Jan. 4 (Bloomberg) -- Oil futures rose to the highest price since May for a second day as European Union governments moved closer to halting purchases from Iran.
Crude advanced for the ninth time in 11 days after the EU said foreign ministers intend to announce harsher sanctions on Iran’s energy and banking industries at their next meeting on Jan. 30. Iran has threatened to block the Strait of Hormuz, through which about 20 percent of the world’s oil flows out of the Persian Gulf, if its exports are restricted.
“Tightening the screws on Iran just makes more tension and more potential for them to shut the Strait of Hormuz,” said Tom Bentz, a director with BNP Paribas Prime Brokerage Inc. “If the Europeans stop buying Iranian oil, they still have to buy it from somewhere else, and it will tighten oil supply.”
Crude for February delivery rose 26 cents, or 0.3 percent, to $103.22 a barrel on the New York Mercantile Exchange, the highest settlement since May 10. Prices climbed 8.2 percent in 2011, the third straight annual gain.
Brent oil for February rose $1.57, or 1.4 percent, to settle at $113.70 a barrel on the London-based ICE Futures Europe exchange.
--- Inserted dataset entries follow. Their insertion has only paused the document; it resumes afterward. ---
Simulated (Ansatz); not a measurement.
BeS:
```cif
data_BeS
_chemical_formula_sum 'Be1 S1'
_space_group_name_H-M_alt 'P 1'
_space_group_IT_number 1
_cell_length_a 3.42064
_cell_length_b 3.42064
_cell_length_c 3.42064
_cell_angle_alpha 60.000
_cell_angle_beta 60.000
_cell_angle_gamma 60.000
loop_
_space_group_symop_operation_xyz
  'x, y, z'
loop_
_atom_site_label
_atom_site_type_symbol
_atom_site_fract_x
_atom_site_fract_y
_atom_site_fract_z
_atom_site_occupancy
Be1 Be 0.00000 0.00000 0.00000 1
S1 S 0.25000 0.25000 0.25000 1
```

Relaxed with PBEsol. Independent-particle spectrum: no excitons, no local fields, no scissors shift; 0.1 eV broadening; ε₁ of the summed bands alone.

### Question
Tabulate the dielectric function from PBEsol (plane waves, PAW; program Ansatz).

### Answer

Brent may rally to $125 if the EU bans imports from Iran, Mike Wittner, head of oil market research for the Americas at Societe Generale SA in New York, said in a phone interview. Such a move would require about 600,000 barrels a day of replacement supply from Saudi Arabia, depleting the country’s spare capacity, he said.
Jan. 30 Meeting
French Foreign Minister Alain Juppe said in Lisbon that he hopes a decision about an embargo on importing oil from Iran may be adopted at the Jan. 30 meeting of foreign ministers.
“We want to tighten sanctions on Iran,” Michael Mann, an EU spokesman, said by telephone in Brussels today. “The things that have been mentioned are the oil sector and the financial sector.”
The U.S. welcomed the push toward an embargo.
“This is consistent with tightening the noose around Iran economically,” Victoria Nuland, a State Department spokeswoman, said at a briefing in Washington. “The place to get Iran’s attention is in the oil sector.”
Oil rose to the intraday high of $103.74 at 9:40 a.m. from $102.37 after Reuters reported that the EU governments reached a deal in principle to ban imports from Iran. The price slipped back over the next half hour.
“People bought the rumor, and now it looks like they are selling the facts,” said Stephen Schork, president of Schork Group Inc., a consulting company in Villanova, Pennsylvania. “You definitely get that kind of knee-jerk reaction, and it’s been priced out of the market now.”
Iran pumped 3.58 million barrels a day of crude in December, according to data compiled by Bloomberg, making it the second-largest producer in the Organization of Petroleum Exporting Countries after Saudi Arabia.
A French-British push for an oil embargo was deflected last month by Greece, which has since decided to abide by any EU-imposed embargo, an official at the Greek environment, energy and climate ministry said yesterday on condition of anonymity.
Oil pared gains as the euro weakened after UniCredit SpA said it would sell shares, adding to speculation that Europe’s economic growth will be constrained by banks’ need for more capital.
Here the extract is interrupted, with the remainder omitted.